The Science · Storage Workload

Model Load: the part of time-to-first-token your GPU can't fix

The real AI behavior this models

Before a local model can answer anything, its weights must travel from your SSD into memory. A 7B model in Q4 quantization is ~4.4 GB; a 32B model is ~20 GB; a 70B model is ~42 GB. On a SATA drive, that 20 GB read alone takes over half a minute at the bus ceiling; on a fast Gen4 NVMe it's a few seconds. No GPU upgrade changes this number — it is set by your storage, and the user feels every second of it as "the AI is loading."

This also isn't a once-per-day cost. Multi-model workflows — a coding model here, a chat model there, an embedding model for search — reload weights constantly, and every model swap pays the storage toll again.
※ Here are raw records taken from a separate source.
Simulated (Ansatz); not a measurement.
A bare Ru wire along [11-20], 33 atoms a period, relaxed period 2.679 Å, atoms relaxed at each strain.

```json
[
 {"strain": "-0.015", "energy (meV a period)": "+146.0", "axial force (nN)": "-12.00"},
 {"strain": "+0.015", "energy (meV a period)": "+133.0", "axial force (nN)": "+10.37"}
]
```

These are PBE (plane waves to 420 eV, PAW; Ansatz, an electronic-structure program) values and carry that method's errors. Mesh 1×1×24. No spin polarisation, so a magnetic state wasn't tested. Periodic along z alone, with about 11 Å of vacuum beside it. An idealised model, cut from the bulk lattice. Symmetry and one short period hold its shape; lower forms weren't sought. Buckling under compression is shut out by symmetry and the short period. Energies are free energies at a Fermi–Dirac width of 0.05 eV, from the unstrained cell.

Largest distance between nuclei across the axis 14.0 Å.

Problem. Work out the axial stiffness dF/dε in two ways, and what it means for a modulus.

Why generic benchmarks can't see it

Sequential MB/s overstates reality. Loading a GGUF file is not one perfect sequential stream: the engine parses headers, maps tensors, and allocates as it reads. CAI measures the end-to-end load a real engine performs, not an idealized copy.
The OS page cache lies. Load the same model twice and the second load comes from RAM at tens of GB/s. Naive benchmarks (and casual reviews) routinely publish that second number. CAI's defenses make this the headline feature of the test.

Exactly what CAI does

Invokes a real llama.cpp binary against a real GGUF model file and parses the engine's own reported model-file load time.
Purges the OS page cache and standby list before each run (administrator required), and records whether the purge succeeded.
Validates every parsed time against physics: if the implied throughput exceeds what a single NVMe drive can deliver over PCIe 5.0 ×4 (~15.75 GB/s), the parsed value is rejected — it was measuring engine initialization, not file I/O — and the wall-clock load time is used instead.
If even the wall-clock time implies impossible throughput, the run is flagged likely_cached and excluded from this test's aggregation. If every run is contaminated, CAI reports the result with an explicit inflation warning rather than pretending. A flattering number that violates the bus speed is not a result; it's a bug, and CAI treats it as one.

What is measured and how it is scored

Metric	Why it matters
Model load time (ms)	The storage component of time-to-first-token
Effective load throughput (MB/s)	Comparable across model sizes
Cache-validity status	Whether each run measured the drive or the page cache

Normalized against CAI v1.0 reference values and folded into the Storage Score by geometric mean — see the methodology.

Run it yourself

CAI_Benchmark_CLI --ttft --llama path\to\llama-cli.exe --model path\to\model.gguf

Why you'll trust the smaller number. CAI will sometimes report a load throughput far below what your drive's spec sheet promises — because it is reporting what an inference engine actually achieves, parsing and allocating as it streams. That gap between spec-sheet MB/s and achieved load speed is precisely the information a buyer needs and no other benchmark publishes.